For Honda and its fans, Type R represents its "racing spirit," which is the company's corporate philosophy of using motorsport to drive innovation and foster teamwork. Honda's a company with a rich racing heritage, spanning almost half a century at the highest echelons of motorsport. The Civic iteration of Type R has always been the mainstay of the Type R badge, the other series either one-offs (like the NSX-R) or discontinued (as with the Integra-R).
VIDEO Customers in Europe, Australia, Japan and many countries in Asia have been enjoying Type R Hondas but the US has never had an officially imported model, partly because of the cost of homologating the vehicles to comply with US regulations. Hopefully, efforts to push Honda USA to officially bring in the car will bear fruit.

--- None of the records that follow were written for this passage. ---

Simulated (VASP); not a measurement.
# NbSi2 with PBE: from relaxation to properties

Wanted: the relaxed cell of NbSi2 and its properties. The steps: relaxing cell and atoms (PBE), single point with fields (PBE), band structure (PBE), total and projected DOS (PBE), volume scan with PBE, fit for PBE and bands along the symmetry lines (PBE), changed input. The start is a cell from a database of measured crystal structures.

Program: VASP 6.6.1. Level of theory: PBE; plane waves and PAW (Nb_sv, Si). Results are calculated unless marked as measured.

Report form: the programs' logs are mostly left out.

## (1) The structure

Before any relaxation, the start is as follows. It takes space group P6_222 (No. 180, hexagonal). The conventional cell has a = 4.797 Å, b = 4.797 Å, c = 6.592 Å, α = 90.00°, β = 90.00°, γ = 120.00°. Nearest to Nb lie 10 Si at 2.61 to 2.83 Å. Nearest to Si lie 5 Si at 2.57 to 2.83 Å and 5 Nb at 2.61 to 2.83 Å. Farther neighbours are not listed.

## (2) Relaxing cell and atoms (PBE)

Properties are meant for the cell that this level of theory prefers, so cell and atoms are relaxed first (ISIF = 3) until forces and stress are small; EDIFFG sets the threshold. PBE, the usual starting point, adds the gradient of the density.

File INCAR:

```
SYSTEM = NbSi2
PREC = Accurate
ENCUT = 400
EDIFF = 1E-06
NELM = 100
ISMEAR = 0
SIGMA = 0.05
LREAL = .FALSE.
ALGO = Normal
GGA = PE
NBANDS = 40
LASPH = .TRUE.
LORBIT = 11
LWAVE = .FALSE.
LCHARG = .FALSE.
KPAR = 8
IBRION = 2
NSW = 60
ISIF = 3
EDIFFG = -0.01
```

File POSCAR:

Honda Type Rs are very special vehicles and are always announced to great acclaim by the automotive community, and the 2015 Honda Civic Type R is no exception. Announced way back in 2012, and proudly displayed during the Geneva Motor Show 2014 earlier this year, the CTR was promised by no less than the President and CEO of Honda , Takanobu Ito, to be the fastest front-wheel-drive car in the Nurburgring.
Originally rumoured to be working on a naturally aspirated 220HP Civic Type R in 2014, Honda was forced back to the drawing boards to design a higher performance car, delaying the release to 2015.
The gestation period has been relatively long -- possibly because of the increasing power levels and rapidly dropping lap times of its competitors, including the Volkswagen Golf, Scirocco R, Seat Leon Cupra, and other super-hot-hatches from Ford and Chinese manufacturer MG. It was made even harder as the Renaultsport Megane 275 Trophy-R raised the bar further by posting a 7:54.36 lap record , the fastest time to date for a front wheel drive car.
To fulfil Ito's promise, the 2015 Honda Civic Type R would have to be a really special car. After almost a year of hitting the drawing boards again, the new 2015 CTR promises to be even more special if for just one reason -- it will be the first factory-turbocharged performance vehicle in Honda's history.
Notorious for not offering turbocharged performance cars and instead relying on incredibly high revving engines and fancy variable valve timing mechanisms like its famous VTEC system to generate high power outputs, Honda has prided itself in making some of the world's best naturally aspirated engines, with near instantaneous throttle response that many drivers consider essential for an exhilarating driving experience.
Honda's reluctance to go the turbo route despite all of its competitors doing so most definitely stems from its concerns that turbocharging would blunt the prized characteristics of Honda performance engines. Even so, with emissions and fuel economy targets being increasingly more demanding, Honda announced a trio of turbocharged engines late in 2013, the crown jewel being the CTR's two-litre four-cylinder turbo engine with VTEC variable valve timing.
With this new CTR engine, Honda's engineers seem to have achieved turbocharging while still preserving the VTEC experience.
"Creating a high output turbocharged engine is relatively easy, but our aim is to retain the VTEC characteristics, so it's high revving, with great responses and easy to control performance," said Patrik Ponec , a product planner at Honda in an interview with CAR magazine, UK.
This achievement must have been something great -- even for a typically understated Japanese company, Honda has made unusually bold claims for the 2015 CTR.
"The Civic Type R concept is not a high performance road car, it's a racing car for the road," proclaims Masaru Hasagawa, the chief stylist in a video.
VIDEO Fans who heard the news of Honda's first turbocharged performance engine were pretty excited as well.
"Suddenly I feel alive again, like there is a purpose in life," said Patrick Lee, a former Honda workshop owner and mechanic in the US and now residing in Singapore. "But I'm afraid of the insurance premiums," he quipped.
"Since the days of the B20 turbo, I dreamt of this day. That was 15 years ago," said another fan, referring to the craze in the 1990s to build cars which could sprint a quarter mile in less than 10 seconds, using nitrous, turbocharging or any combination of techniques, and the inspiration of action film "The Fast and the Furious."
While the US waits for Honda's decision, the first deliveries of the powerful and fast Honda Civic Type R will hit the rest of the world soon. Even if it doesn't beat the Renault's Nurburgring record , Honda's devoted fans have something to look forward to after a two-year wait.